Recipe by erinc502
healthy and yummy muffins perfect for a snack or part of a complete breakfast!
Top Review by stephaniemiller1701
Good base recipe for moist muffins. I made 17 full sized ones as I don't have a mini muffin tin - baked at 375 for 20 min. I only had coconut oil and olive oil on hand, so I used the coconut oil, coconut yogurt instead of plain, and added some shredded coconut in with the oats. They were delicious, but a bit sticky. Because the yogurt was sweetened, next time I would take down the brown sugar amount, even though they were not overly sweet.

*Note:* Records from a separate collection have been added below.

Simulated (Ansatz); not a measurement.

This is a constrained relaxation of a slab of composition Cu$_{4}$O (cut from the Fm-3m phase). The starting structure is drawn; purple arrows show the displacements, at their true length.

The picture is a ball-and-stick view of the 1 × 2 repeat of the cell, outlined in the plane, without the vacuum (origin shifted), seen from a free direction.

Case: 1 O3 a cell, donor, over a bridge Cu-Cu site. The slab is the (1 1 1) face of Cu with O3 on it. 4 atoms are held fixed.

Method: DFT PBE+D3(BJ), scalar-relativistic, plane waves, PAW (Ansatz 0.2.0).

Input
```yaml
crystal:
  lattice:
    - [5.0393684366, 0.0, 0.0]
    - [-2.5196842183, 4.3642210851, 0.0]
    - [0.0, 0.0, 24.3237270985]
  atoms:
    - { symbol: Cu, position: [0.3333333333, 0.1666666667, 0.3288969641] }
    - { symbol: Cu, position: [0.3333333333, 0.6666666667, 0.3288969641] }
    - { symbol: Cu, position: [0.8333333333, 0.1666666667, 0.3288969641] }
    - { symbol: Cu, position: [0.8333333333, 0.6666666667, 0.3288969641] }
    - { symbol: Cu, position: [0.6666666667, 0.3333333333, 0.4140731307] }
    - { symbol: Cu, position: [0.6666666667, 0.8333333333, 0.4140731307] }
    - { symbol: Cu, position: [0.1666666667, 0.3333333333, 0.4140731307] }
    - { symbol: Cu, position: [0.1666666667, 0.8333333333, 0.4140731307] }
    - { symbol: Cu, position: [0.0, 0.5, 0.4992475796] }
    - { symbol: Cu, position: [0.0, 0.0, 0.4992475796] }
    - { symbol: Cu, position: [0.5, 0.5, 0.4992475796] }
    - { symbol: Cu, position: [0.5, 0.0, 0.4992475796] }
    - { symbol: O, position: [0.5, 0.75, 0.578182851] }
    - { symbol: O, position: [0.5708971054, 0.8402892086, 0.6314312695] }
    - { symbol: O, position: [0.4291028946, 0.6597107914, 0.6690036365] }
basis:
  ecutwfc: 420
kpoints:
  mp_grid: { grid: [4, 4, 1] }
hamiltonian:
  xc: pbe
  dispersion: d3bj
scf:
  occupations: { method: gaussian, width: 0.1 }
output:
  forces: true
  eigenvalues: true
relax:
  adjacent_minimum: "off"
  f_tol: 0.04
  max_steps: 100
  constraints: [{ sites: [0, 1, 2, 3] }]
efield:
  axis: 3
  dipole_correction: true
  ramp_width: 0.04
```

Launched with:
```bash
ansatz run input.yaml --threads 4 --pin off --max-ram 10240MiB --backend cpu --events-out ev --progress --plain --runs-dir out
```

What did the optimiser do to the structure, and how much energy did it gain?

- 2 cups about 3/4 pound mcintosh apples, peeled and shredded
- 1 1⁄2 cups flour
- 1 cup quick-cooking oats
- 2⁄3 cup brown sugar
- 1 1⁄2 teaspoons baking powder
- 1⁄2 teaspoon baking soda
- 1⁄2 teaspoon salt
- 1⁄2 teaspoon ground cinnamon
- 1⁄4 cup nonfat milk
- 2 tablespoons vegetable oil
- 1 teaspoon vanilla extract
- 1 (8 ounce) carton plain low-fat yogurt
- 1 egg
Directions See How It's Made
- Preheat oven to 400 degrees. Coat muffin tin with cooking spray.
- Place apples on paper towels and squeeze until barely moist. Set aside.
- Combine flour and next 6 ingredients in a medium bowl; stir with a whisk Make a well in the center of mixture.
- In another bowl, whisk together milk, oil, vanilla, yogurt, and egg. Add to well of flour mixture, stirring just until moist.
- Stir in apples. Spoon batter in muffin cups. Bake for 8-10 minutes or until muffins spring back when touched lightly in center. Remove muffins immediately and cool on wire rack.